PROVISIONS REGARDING CERTAIN BUSINESS COMBINATIONS

         Our Restated Articles of Incorporation require the affirmative vote
of the holders of at least 80% of the outstanding shares of our capital
stock to approve a merger and certain other business combinations involving
any holder of 5% or more of our common stock and us. However, if 75% or more
of the members of our Board of Directors approve the transaction, the
supermajority shareholder vote is not required.


         Currently, our directors and executive officers own approximately
25% of our outstanding common stock. Upon the completion of this offering,
our directors and officers would own approximately 22% of our outstanding
common stock. As a result, these insiders will effectively control the
election of our Board of Directors and thus our direction and future
operations, and our other shareholders may lack an effective vote with
respect to these matters. Consequently, the directors and executive officers
possess sufficient voting power to significantly affect the vote on, and
perhaps prevent, certain mergers and other business combinations.

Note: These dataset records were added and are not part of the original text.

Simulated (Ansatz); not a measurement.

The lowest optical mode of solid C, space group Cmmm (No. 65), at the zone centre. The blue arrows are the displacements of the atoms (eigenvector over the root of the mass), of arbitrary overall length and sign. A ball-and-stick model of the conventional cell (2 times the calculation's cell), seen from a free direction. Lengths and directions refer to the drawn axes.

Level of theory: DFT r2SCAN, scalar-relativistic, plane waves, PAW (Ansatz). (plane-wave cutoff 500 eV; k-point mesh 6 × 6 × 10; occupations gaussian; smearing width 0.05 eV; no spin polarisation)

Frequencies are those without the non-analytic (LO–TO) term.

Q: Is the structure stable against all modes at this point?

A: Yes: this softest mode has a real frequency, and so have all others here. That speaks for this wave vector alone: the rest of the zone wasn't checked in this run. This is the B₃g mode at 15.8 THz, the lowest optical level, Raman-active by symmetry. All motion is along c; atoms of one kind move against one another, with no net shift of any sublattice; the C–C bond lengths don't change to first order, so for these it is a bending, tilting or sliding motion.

ELECTION, CLASSIFICATION AND REMOVAL OF DIRECTORS

         Our Restated Articles of Incorporation provide for a classified
Board of Directors, with approximately one-third of the entire Board of
Directors being elected each year and with directors serving for terms of
three years. Directors are elected by a plurality of votes cast. Holders
of common

                                    23





stock have the right to cumulate their votes in the election of directors.
Our Restated Articles of Incorporation provide that any director, or the
entire Board of Directors, may be removed at any time by our shareholders,
without cause, by the affirmative vote of the holders of at least 80% of
the shares entitled to vote for the election of directors, and may be
removed for cause by an affirmative vote of a majority of the shares
entitled to vote.

SHAREHOLDER APPROVAL OF TRANSACTIONS

         An affirmative vote of at least 80% of the shares of our common
stock is required to amend the provisions of our Restated Articles of
Incorporation relating to the removal of a director or the approval
requirement for a merger or business combination with a holder of 5% or more
of our common stock. In addition, under Missouri law an affirmative vote of
at least two-thirds of the shares of our common stock is required to approve
a merger or sale of substantially all of our assets. Except for the
foregoing, any other proposal voted on by the shareholders will be approved
if the majority of the votes cast at the shareholders' meeting (at which a
quorum is present) called for the purpose of considering any such action are
cast in favor of the proposal.

LIQUIDATION RIGHTS

         In the event of our liquidation, dissolution or winding up, holders
of our common stock are entitled to receive equally and pro-rata per share
any assets distributable to shareholders, after payment of debts and
liabilities.

OTHER MATTERS

         Holders of our common stock do not have preemptive rights or
conversion rights with respect to our common stock. Except in connection
with certain business combinations and except as noted below, we can issue
new shares of authorized but unissued common stock without shareholder
approval. The bylaws of The Nasdaq Stock Market, Inc. governing the Nasdaq
National Market, on which our common stock is quoted, require issuers to
obtain shareholder approval for the issuance of securities in connection
with the acquisition of a business, company, assets, property or securities
representing such interests where the present or potential issuance of
common stock or securities convertible into common stock in connection with
such acquisition could result in an increase of 20% or more in the
outstanding shares of common stock. Accordingly, the future issuance of
common stock may require shareholder approval under those rules.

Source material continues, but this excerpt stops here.